Wed, April 23, 10:50am to 12:20pm MDT (10:50am to 12:20pm MDT), The Colorado Convention Center, Floor: Meeting Room Level, Room 707

Abstract

Building on Edouard Glissant’s “submarine roots,” McKittrick & Woods (2007) describe Black geographies as the “oceanic history of [the] diaspora…integral to and entwining with…‘coloniality’s persistence’” (pp. 5). That is, to map Black genealogies is to dig into watery depths–upending Eurocentric ideologies of place. Though often celebrated, the watershed moment of Brown v. Board extended settler colonial persistence by exposing Black roots to the “white rage” (Love, 2024) of academic literacies and language. This paper explores this entangled linguistic legacy through the storytelling genealogies of two historically Black neighborhoods as mediated by the author. Through an auto-interactional analysis of interviews with the author’s elders, this paper discusses how Black epistemologies of education are passed to continue counternarratives that question dominant definitions of language, literacy, and equality.

Common sense notions of place and belonging situated in white supremacy have been undermined by the Black geographies since 1619–birthing, feeding, and nourishing the Black languages that carry Black knowledge. Intimately tied to the Atlantic and the waterways that are both sites of Black suffering and liberation, this non-normative mapping is “a network of branches, cultures, and relations that position black geographies and the oceanic history of diaspora as integral to and entwining with – rather than outside – what has been called “coloniality’s persistence”” (McKittrick & Woods, 2007, p. 5). While Black folx are no longer on the plantations of yesterday, white supremacy still dictates American ideologies.

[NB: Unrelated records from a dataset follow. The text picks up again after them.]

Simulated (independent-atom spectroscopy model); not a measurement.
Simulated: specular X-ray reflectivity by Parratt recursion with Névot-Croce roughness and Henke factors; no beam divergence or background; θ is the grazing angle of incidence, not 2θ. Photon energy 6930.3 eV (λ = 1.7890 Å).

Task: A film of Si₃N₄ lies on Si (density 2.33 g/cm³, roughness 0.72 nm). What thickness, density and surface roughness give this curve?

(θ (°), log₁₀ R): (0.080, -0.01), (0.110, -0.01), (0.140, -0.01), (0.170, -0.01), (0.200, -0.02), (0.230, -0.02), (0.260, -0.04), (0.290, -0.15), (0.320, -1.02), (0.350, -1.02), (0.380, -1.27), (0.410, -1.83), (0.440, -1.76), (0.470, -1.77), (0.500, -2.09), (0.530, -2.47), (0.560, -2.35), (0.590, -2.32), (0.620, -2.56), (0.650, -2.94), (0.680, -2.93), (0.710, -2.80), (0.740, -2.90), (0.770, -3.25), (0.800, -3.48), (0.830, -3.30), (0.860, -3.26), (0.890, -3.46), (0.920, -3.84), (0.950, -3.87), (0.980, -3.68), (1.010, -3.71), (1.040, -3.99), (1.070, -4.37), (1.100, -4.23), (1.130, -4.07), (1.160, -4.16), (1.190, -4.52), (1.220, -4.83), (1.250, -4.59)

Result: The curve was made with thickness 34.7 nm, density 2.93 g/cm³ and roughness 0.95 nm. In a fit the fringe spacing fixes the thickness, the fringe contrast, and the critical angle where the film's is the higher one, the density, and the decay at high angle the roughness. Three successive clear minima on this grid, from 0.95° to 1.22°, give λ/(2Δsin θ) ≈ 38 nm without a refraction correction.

In order to chart the Black educational geographies of Haiti in Rockville, MD. and Harrisburg, PA, I asked family elders to create maps of their neighborhoods and engage in interviews about their maps. These elders consisted of my father and five of his siblings (Rockville), as well as my mother and three of her cousins (Harrisburg). These elders completed their K-12 schooling during various phases of racial desegregation from its initial implementation following Brown v. Board to later attempts at rectification of de facto segregation. Through critical multimodal discourse analysis (CMDA), I analyze these maps and interviews as a subjective member of a conversation negotiating memory and meaning to create an intergenerational pedagogy of resistance (Rusoja, 2022).

By engaging CMDA, this paper decentralizes the whiteness that creates figured worlds (Gee, 2004) of Blackness to focus on how Black Language builds geographies through intergenerational exchange. Thus Black Language is the linguistic context through which I understand the specific connections between intergenerational storytelling within family, Black communal space, and understandings of education. Given context is strictly interrogated down to the socially-situated production and reception of a text (Ledin & Machin, 2019) in CMDA, I focus on the network of meaning-making beyond what is said. This takes into account gestures and movement within space.

Based on preliminary analysis, the data demonstrates an exclusion of formal schooling places from community, mediated by communicative and linguistic moves that emphasize a Blackness formed by local and generational knowledge counter to global epistemologies. Black geographies are thus the foundation of Black knowledge that evolves not under the demands of whiteness, but in response to individual and communal experiences molded by intergenerational relations.